Rev. Dec. 13,. Jan 17, 2004; December 1; November 29, 2003
Einstein’s Special Theory of Relativity and the Problems in the Electrodynamics of Moving Bodies that Led him to it.
John D. Norton[1]
Department of History and Philosophy of Science
University of Pittsburgh
Pittsburgh PA 15260
Prepared for Cambridge Companion to Einstein, M. Janssen and C. Lehner, eds., Cambridge University Press.
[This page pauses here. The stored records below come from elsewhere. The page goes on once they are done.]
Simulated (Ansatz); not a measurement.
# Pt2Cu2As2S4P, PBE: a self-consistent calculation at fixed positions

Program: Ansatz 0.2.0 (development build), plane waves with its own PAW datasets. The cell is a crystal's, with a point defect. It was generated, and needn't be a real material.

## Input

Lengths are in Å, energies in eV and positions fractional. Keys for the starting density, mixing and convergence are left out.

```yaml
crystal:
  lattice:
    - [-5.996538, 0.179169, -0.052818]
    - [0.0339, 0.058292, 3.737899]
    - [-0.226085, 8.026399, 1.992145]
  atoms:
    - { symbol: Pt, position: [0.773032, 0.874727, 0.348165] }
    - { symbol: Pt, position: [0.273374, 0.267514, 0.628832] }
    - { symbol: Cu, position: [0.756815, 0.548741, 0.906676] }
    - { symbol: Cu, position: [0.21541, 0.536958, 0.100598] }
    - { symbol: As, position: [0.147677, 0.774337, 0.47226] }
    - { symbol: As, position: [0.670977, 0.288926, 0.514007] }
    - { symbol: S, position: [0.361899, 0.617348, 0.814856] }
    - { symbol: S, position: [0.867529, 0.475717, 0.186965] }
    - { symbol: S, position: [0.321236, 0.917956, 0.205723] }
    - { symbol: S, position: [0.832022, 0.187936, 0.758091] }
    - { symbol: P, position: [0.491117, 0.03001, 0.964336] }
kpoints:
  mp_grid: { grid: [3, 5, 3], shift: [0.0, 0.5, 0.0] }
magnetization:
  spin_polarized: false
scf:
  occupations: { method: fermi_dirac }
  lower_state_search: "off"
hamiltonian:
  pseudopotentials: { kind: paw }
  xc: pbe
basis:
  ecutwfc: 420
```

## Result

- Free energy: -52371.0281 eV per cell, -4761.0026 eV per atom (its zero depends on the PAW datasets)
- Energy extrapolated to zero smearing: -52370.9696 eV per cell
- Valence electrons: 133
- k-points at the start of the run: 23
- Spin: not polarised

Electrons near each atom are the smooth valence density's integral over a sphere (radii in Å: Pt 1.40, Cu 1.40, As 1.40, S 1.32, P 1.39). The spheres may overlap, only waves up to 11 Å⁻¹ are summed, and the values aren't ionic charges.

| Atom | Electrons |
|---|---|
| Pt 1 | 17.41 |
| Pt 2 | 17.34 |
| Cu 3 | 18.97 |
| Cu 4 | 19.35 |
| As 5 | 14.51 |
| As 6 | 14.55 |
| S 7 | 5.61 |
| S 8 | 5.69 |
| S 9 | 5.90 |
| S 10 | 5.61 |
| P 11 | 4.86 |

Typesetter: the figures embedded here are lower resolution tif images. The original figures were drawn using a vector graphics program (Canvas 9) and should be printed from vector graphic files, e.g. epsf.
1. Introduction
Modern readers turning to Einstein’s famous 1905 paper on special relativity may not find what they expect. Its title, “On the electrodynamics of moving bodies,” gives no inkling that it will develop an account of space and time that will topple Newton’s system. Even its first paragraph just calls to mind an elementary experimental result due to Faraday concerning the interaction of a magnet and conductor. Only then does Einstein get down to the business of space and time and lay out a new theory in which rapidly moving rods shrink and clocks slow and the speed of light becomes an impassable barrier. This special theory of relativity has a central place in modern physics. As the first of the modern theories, it provides the foundation for particle physics and for Einstein’s general theory of relativity; and it is the last point of agreement between them. It has also received considerable attention outside physics. It is the first port of call for philosophers and other thinkers, seeking to understand what Einstein did and why it changed everything. It is often also their last port. The theory is arresting enough to demand serious reflection and, unlike quantum theory and general relativity, its essential content can be grasped fully by someone merely with a command of simple algebra. It contains Einstein’s analysis of simultaneity, probably the most celebrated conceptual analysis of the century.
Many have tried to emulate Einstein and do in their fields just what Einstein did for simultaneity, space and time. For these reasons, many have sought to understand how Einstein worked his magic and came to special relativity. These efforts were long misled by an exaggeration of the importance of one experiment, the Michelson-Morley experiment, even though Einstein later had trouble recalling if he even knew of the experiment prior to his 1905 paper.[2] This one experiment, in isolation, has little force. Its null result happened to be fully compatible with Newton’s own emission theory of light. Located in the context of late 19th century electrodynamics when ether-based, wave theories of light predominated, however, it presented a serious problem that exercised the greatest theoretician of the day.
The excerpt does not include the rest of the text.